Galley proof in the mail
When I hear the word “galley” I instantly see the ships of Ben Hur with their bronze prow-rams slamming into each other as gold-helmeted, scarlet-caped Roman Centurions grapple on the deck, stabbing with their gladius’s as flaming stunt men fall screaming into the blood-wine-dark sea. Trireme galleys rowed by sweaty slaves such as Charlton Heston and perhaps Tony Curtis as a Viking thrown in. Now that was a funny movie: Viking with Tony Curtis, the least likely Viking in the history of the cinematic world (“my fahdduh is in duh castle!”), vs. his long-lost brother Kirk Douglas—a fine specimen of the Norse manhood.
But I digress. My publisher Jon Womack called to tell me the book is in the mail. I will read it for errors—supposedly there are always some corrections—and then it will be printed in limited quantities to be sent to reviewers.

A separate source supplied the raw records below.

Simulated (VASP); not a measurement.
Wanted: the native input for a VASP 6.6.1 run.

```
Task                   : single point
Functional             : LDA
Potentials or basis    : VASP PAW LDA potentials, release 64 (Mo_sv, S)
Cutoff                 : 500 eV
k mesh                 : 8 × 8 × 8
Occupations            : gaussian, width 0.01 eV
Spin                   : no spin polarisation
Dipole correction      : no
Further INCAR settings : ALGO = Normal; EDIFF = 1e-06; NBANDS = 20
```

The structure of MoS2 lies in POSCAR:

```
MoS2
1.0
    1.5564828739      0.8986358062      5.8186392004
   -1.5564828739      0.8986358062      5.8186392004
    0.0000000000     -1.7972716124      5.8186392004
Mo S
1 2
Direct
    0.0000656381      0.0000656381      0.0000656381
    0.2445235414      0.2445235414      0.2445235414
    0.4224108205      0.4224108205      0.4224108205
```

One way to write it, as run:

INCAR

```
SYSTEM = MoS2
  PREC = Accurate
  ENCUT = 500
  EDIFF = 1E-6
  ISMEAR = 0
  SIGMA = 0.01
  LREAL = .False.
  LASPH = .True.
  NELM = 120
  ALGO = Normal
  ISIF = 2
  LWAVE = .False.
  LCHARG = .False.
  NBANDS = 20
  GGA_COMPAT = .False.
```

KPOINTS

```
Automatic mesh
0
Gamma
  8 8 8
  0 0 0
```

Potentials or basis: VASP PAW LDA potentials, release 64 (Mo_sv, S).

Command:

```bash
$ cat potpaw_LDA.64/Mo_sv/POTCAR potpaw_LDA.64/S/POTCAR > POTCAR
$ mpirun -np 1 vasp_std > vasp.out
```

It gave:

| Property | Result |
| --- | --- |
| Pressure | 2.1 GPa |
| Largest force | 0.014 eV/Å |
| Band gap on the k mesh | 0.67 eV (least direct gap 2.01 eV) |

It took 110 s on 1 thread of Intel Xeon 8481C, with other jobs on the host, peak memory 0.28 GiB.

Just who these reviewers are is still a bit of a mystery to me. My theory is that the song is so well known that the book cover will attract readers who don’t regularly frequent the world of book reviews. I would love to get a great write-up in the NY Times book review, but I get the feeling that my lack of a literature degree from Columbia or Brown might prove a barrier to its review in those august pages. Perhaps I am being somewhat of reverse snot in this regard.
It is a rock‘n’roll book, and therefore could be a candidate for sneerage from certain highbrow reviewers. I hope not. I have aspirations as a writer of other kinds of books. I have several done already. Quasi-historical epics, adventures for younger readers (my sons, old and young, love them), baseball stories, sci-fi fantasy thrillers—and more rock books as well. I hope reviewers will look kindly upon my writing, not just toss the book into the Rock pile. Oh heck, I am from the Rock pile.
Don’t hold your breath for a free copy for review. These books cost money. I am selling them. A few will get freebies. Support your songwriter/author! General sales begin at the end of September with the book concert tour: Amazon, Barnes & Noble, Kindle, indie bookstores.
So, row, you Macedonian sea-scum-dogs! Marc Anthony’s fleet has sallied forth from Actium. We row for the glory of Rome! Pull those oars to the drum beat, feel the lash of the oar-master’s whip. Ramming speed!